In some ways, these Shore pieces are the most memorable parts of these films for me, although this could be because I have the attention span of a small rodent.
Searches on LimeWire and Gnutella are fruitless; I'm not sure these scores are even on CD, and even if they are, nobody's sharing them. (You wouldn't believe how impossible it's been to find a shared copy of Philip Glass's score for The Hours, and that one's recent and relatively popular!)
In fact, I'm pretty sure that Looking for Richard (Al Pacino's docu-fictional love letter to Shakespeare, Shakespearean acting and the conflict between American anti-aristocracy and--zzzzzz...) exists now only as a video tape I haven't accidentally stolen from Facets yet. No DVD yet, and certainly no soundtrack album on CD.

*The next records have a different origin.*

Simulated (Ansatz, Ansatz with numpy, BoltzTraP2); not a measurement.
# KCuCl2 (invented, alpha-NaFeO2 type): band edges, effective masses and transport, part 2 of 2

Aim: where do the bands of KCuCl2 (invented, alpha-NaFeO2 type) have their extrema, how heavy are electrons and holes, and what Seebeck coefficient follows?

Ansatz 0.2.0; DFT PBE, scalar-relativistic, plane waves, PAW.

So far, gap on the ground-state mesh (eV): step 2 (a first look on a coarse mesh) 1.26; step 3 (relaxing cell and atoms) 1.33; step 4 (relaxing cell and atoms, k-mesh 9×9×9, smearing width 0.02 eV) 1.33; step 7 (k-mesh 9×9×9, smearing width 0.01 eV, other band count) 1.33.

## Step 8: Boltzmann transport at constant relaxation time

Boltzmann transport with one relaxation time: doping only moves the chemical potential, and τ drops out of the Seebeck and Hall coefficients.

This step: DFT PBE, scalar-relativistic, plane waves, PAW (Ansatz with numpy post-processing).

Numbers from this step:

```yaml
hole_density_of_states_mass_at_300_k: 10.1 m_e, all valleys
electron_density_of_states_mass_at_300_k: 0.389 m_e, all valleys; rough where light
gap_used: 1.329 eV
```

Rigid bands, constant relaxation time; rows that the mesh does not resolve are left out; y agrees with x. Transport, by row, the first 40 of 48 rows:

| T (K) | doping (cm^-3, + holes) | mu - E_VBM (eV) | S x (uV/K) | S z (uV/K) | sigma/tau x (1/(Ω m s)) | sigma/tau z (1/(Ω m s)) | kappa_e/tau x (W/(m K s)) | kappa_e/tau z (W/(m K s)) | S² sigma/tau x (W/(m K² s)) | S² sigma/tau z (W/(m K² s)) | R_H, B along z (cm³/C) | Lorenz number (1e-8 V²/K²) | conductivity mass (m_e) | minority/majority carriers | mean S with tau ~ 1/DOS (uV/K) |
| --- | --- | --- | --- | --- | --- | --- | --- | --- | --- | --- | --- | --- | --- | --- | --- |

The problem with videotape is that, well, in order to get to the end title music I have to sit through Looking for Richard. Aidan Quinn aquits himself fairly decently as Richmond, but while Al Pacino is many things, my children, we find that King Richard III he most certainly is not. Winona Ryder's involvement is duly noted, but I don't remember her in the movie. I can remember the various British actors and scholars who talk about Shakespeare, and I remember various slow-motion shots of Pacino walking around on a basketball court. No Winona. The IMDb tells me she was in the movie, however, and I'm inclined to believe them.
I don't want the movies. I will take their exit music, and sell the rest for scrap.